Friday, 06/30/2017 7:27:43 PM

Friday, June 30, 2017 7:27:43 PM

Post# of 108590
The company has clearly been in contact with the SEC:

Likely satisfying the requirements for 'Rule 10b-18'

The Rule 10B-18 is a Securities and Exchange Commission (SEC) rule that provides a "safe harbor" for companies and their affiliated purchasers when the company or affiliates repurchase the company's shares of common stock. This means they will not be deemed to have violated anti-fraud provisions of the Securities Exchange Act of 1934. The repurchases must fall within the four conditions of the rule.

(1) Manner of purchase: The issuer or affiliate must purchase all shares from a single broker or deal during a single day.

(2) Timing: An issuer with an average trading volume less than $1 million per day or a public float value below $150 million is unable to trade within the last 30 minutes of trading. Companies with higher average-trading-volume or public float value can trade up until the last 10 minutes.
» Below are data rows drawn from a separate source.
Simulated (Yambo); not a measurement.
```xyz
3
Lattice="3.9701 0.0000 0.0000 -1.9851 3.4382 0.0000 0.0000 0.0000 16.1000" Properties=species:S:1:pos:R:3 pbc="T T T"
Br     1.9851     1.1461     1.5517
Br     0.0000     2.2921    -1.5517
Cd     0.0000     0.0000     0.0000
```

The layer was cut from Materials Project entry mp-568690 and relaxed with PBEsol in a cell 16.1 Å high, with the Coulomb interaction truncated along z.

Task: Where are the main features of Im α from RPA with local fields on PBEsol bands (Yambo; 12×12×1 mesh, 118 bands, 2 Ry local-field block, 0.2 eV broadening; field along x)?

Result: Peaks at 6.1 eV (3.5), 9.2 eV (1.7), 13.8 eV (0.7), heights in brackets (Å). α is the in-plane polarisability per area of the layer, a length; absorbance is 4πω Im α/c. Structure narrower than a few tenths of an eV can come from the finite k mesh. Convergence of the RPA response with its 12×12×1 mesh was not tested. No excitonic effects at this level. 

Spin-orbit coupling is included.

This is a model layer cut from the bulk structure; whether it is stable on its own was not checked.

(3) Price: The issuer must repurchase at a price that does not exceed the highest independent bid or the last transaction price quoted.

(4) Volume: The issuer can't purchase more than 25% of the average daily volume.

Even though the rule provides safe harbor, the repurchases must be reported in compliance with the various regulations. The safe harbor is not available if the repurchases were made in an effort to evade federal securities laws.